Reputation: 1327
I am trying to copy files from S3 to HDFS using the following command:
hadoop distcp s3n://bucketname/filename hdfs://namenodeip/directory
However this is not working, getting an error as following:
ERROR tools.DistCp: Exception encountered
java.lang.IllegalArgumentException: Invalid hostname in URI
I have tried to add the S3 keys in hadoop conf.xml, and it is also not working. Please help me the appropriate step by step procedure to achieve the file copy from S3 to HDFS.
Thanks in advance.
Upvotes: 2
Views: 27527
Reputation: 1327
The command should be like this :
Hadoop distcp s3n://bucketname/directoryname/test.csv /user/myuser/mydirectory/
This will copy test.csv file from S3 to a HDFS directory called /mydirectory in the specified HDFS path. In this S3 file system is being used in a native mode. More details can be found on http://wiki.apache.org/hadoop/AmazonS3
Upvotes: 7
Reputation: 3557
Copy log files stored in an Amazon S3 bucket into HDFS. Here --srcPattern option is used to limit the data copied to the daemon logs.
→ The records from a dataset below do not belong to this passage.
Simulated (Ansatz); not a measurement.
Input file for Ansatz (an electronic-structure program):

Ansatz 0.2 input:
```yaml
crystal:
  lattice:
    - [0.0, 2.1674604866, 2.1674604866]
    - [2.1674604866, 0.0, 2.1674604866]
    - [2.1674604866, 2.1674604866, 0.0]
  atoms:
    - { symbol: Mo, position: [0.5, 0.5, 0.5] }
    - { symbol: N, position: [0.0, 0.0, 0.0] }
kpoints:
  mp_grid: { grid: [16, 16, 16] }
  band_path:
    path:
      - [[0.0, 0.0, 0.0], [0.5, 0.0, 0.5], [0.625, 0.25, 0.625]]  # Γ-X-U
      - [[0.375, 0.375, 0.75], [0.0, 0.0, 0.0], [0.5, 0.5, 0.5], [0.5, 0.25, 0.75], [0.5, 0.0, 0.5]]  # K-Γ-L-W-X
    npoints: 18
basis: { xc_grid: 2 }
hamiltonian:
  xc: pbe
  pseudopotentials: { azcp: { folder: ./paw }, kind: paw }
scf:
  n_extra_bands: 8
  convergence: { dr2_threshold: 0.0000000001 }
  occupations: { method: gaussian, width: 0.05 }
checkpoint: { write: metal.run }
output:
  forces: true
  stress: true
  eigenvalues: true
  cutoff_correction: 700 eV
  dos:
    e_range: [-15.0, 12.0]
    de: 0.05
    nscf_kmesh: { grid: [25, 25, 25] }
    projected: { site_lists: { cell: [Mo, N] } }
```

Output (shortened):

Linux, UNIX, and Mac OS X users:
./elastic-mapreduce --jobflow j-3GY8JC4179IOJ --jar \
/home/hadoop/lib/emr-s3distcp-1.0.jar \
--args '--src,s3://myawsbucket/logs/j-3GY8JC4179IOJ/node/,\
--dest,hdfs:///output,\
--srcPattern,.*daemons.*-hadoop-.*'
Windows users:
ruby elastic-mapreduce --jobflow j-3GY8JC4179IOJ --jar /home/hadoop/lib/emr-s3distcp-1.0.jar --args '--src,s3://myawsbucket/logs/j-3GY8JC4179IOJ/node/,--dest,hdfs:///output,--srcPattern,.*daemons.*-hadoop-.*'
Please check this link for more :
http://docs.aws.amazon.com/ElasticMapReduce/latest/DeveloperGuide/UsingEMR_s3distcp.html
Hope this helps!
Upvotes: 1